Producer Vivian Le spoke with Deepa Bhasthi; Sudha Rajagopalan, Senior Lecturer of Eastern European Studies at the University of Amsterdam; Kirill Razlogov, film historian and critic; Anton Seyduzov, Elmar Hashimov, Professor of English at Biola University

Special thanks to Jessica Bachman and Deepa Bhasthi

  1. uthor

    To this days, American films in Poland are still translated (not dubbed) like the clip of the Russian movie in the episode. You’d think someone would make proper dubbings.

    1. Piotr

      I actually prefer this voice over to dubbing. Dubbed movies and TV series, especially badly dubbed ones (so a majority on TV) sound extremely awkward. And the connection between actors’ voices and the sounds of their surroundings is very hard to replicate. Every time I went abroad as a kid [to countries with dubbed movies] it struck me how unnatural and weird this foreign TV is :)

  2. Kunal Ghevaria

    Loved this episode.

    Growing up in Mumbai in the 1980s we definitely had a lot of Soviet science books. I remember one quite vividly called ‘Flying Trains’ by Mir Publishers that had a lot of the science (and complex equations) for MagLev train systems.

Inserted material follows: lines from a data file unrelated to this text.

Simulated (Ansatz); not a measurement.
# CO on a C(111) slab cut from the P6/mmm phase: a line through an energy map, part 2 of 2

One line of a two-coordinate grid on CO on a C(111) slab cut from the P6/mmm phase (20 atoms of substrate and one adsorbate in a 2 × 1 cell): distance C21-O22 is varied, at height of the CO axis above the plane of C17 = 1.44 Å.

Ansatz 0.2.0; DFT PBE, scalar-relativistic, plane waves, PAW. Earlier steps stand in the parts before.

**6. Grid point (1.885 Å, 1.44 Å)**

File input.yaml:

    When I moved to the USA in the early 2000s, I definitely had Russian cab drivers sing me Bollywood songs, which shocked me as I had no idea Bollywood was so popular there.

  3. Piotr

    If you like the outlandish grassroots Russian voiceovers of bootleg Hollywood blockbusters, you’re going to love this:

    In Poland in the 90s, there was a huge bootleg market for computer games. They were usually sold on bazaars and often by people from the former USSR.

    Some of these games were actually translated AND dubbed by Russians/Belarussians/Ukrainians to… err… something like a hilarious, half-baked version of Polish read with this strong, signature ‘russian spy in a hollywood movie’ accent.

    I still have Age of Empires and Commandos translated this way. It’s triple the fun :D

  4. Lewis Orz

    I loved this episode! It is the quirky and esoteric details that I love about this podcast. What is the music behind Sudha Rajagopalan around 15:40? What she says is so beautiful… and “an unbridle sense that there are no boundaries to what you can feel and how you can express those feelings…”

    1. 99pi

      Thank you! We love it too! The music is an original piece by our brilliant composer, Sean Real.

  5. joseph

    I actually HAVE watched Tarkovsky’s Stalker at midnight. I found it captivating and couldn’t sleep afterward.

  6. Novurazli Itgapanli

    To see the Soviet cultural exchange programme solely as a geopolitical maneuever or attempt to mysteriously “influence” the Indian society is missing the ideological basis of such actions. No matter how thick the layers of anti-Soviet propaganda remains in the US and the West in general, three decades into the fall of the USSR, its legacy as a champion for universal education, public health and social housing shines through. This was the ideology that poor, underserved and overexploited masses have the right to cheap books, education and healthcare. That’s why instead of building McDonald’s Soviets were sending books to countries like India. Calling this a geopolitical game, is like calling Gutenberg a member of Politburo. Well yes, sure, if you prefer to call it that.

    As Elmar Hashimov may probably attest, social and cultural achievements of Soviet Union (in Azerbaijan, but also in many other Soviet republics) stands in stark contrast with the cultural degradation and incredible inequality that replaced it in many post-Soviet countries. And finally, unlike what was claimed in the episode, Soviet cinema did indeed produce masterpieces during Stalin’s time (for instance, see the Azeri film called New Horizons (1940) — Yeni Horizont in Azerbaijani), albeit lower in number, for obvious reasons.

  7. Thank you, for the post-episode “from bombay with love”

    I grew up in Mumbai and i like subtopic Bollywood-mania, Video Killed the Bollywood Star. it is detailed and well-focused.